What Happened to Microsoft Azure on Friday; Death by Security Certificate

An expired SSL (secure sockets layer) certificate just became the lethal bugaboo for Microsoft’s Azure Cloud Storage services when the expiration pulled down the cloud service on Friday afternoon. It took the software mega-giant less than a day to fix the problem and Microsoft announced on Saturday that the service had been entirely restored.

“Beginning Friday, February 22 at 12:44 PM PST, Storage experienced a worldwide outage impacting HTTPS operations (SSL traffic) due to an expired certificate,” Microsoft revealed on the Windows Azure service dashboard during the outage.

Not only did the outage affect much of the Azure service, but customers also reported issues struck Xbox Music and Video services—potential issues also reported by the company while the service was being restored.

“Further updates will be published to keep you apprised of the situation. We apologize for any inconvenience this causes our customers,” the company said.

Repairs completed, but what led to a single expired certificate to cause a global outage?

This isn’t the first time that Microsoft Azure has suffered an outage that affected a multitude of their customers. Last year, also in February, Windows Azure Management Service went down and the problem spread to Windows Azure Compute. That outage was also caused by a certificate problem due to a date-related issue triggered by Leap Day.

The company, since contacted, has not revealed the source of how a certificate was permitted to expire or how the expiration itself led to the outage.

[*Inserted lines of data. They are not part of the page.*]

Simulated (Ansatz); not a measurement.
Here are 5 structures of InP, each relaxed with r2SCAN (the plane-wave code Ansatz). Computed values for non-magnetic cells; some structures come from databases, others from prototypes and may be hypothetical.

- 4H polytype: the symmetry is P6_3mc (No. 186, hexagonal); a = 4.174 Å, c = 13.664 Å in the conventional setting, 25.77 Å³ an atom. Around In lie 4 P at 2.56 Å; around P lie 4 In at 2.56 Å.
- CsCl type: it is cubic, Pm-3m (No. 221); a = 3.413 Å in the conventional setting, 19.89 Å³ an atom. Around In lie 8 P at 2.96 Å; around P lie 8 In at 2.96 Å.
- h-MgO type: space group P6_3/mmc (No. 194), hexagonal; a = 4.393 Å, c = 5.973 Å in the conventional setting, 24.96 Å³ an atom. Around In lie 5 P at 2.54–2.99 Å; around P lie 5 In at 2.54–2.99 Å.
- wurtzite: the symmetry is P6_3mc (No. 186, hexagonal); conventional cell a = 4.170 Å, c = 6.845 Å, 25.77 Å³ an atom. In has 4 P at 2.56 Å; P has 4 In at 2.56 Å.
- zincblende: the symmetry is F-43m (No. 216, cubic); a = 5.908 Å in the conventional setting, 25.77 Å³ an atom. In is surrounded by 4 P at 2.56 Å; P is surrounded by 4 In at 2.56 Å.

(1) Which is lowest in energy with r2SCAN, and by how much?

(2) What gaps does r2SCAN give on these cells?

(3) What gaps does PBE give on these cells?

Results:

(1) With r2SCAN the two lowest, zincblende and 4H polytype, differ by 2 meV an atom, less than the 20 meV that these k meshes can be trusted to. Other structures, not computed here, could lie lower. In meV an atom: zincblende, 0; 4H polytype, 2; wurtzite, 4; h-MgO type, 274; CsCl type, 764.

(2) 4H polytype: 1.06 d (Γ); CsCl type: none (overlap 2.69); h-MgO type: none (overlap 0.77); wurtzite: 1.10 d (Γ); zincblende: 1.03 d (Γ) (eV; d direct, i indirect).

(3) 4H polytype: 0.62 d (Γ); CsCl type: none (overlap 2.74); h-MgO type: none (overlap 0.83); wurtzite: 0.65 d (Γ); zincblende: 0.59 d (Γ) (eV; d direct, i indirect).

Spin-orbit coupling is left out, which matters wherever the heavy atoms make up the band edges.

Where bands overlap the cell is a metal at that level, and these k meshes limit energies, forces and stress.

Microsoft isn’t the only cloud provider in the ecology to suffer from outages that lasted hours or even portions of days. Amazon Web Services has suffered several massive outages (July 2012, August 2012) as well has Google (September 2012, December 2012). These outages and the usefulness of cloud architectures that depend on systems such as AWS and Azure lead to questions of how to handle or crisis manage when the primary provider has a massive failure.

Companies such as Reddit and Netflix rely heavily on AWS. As a result, Netflix has been working on open source libraries for crisis recovery should their cloud-based infrastructure through AWS gets borked—but so far nobody has been able to survive massive outages without a scratch; although Netflix has been working on solutions to make sure customers still get served even if the cloud isn’t serving them.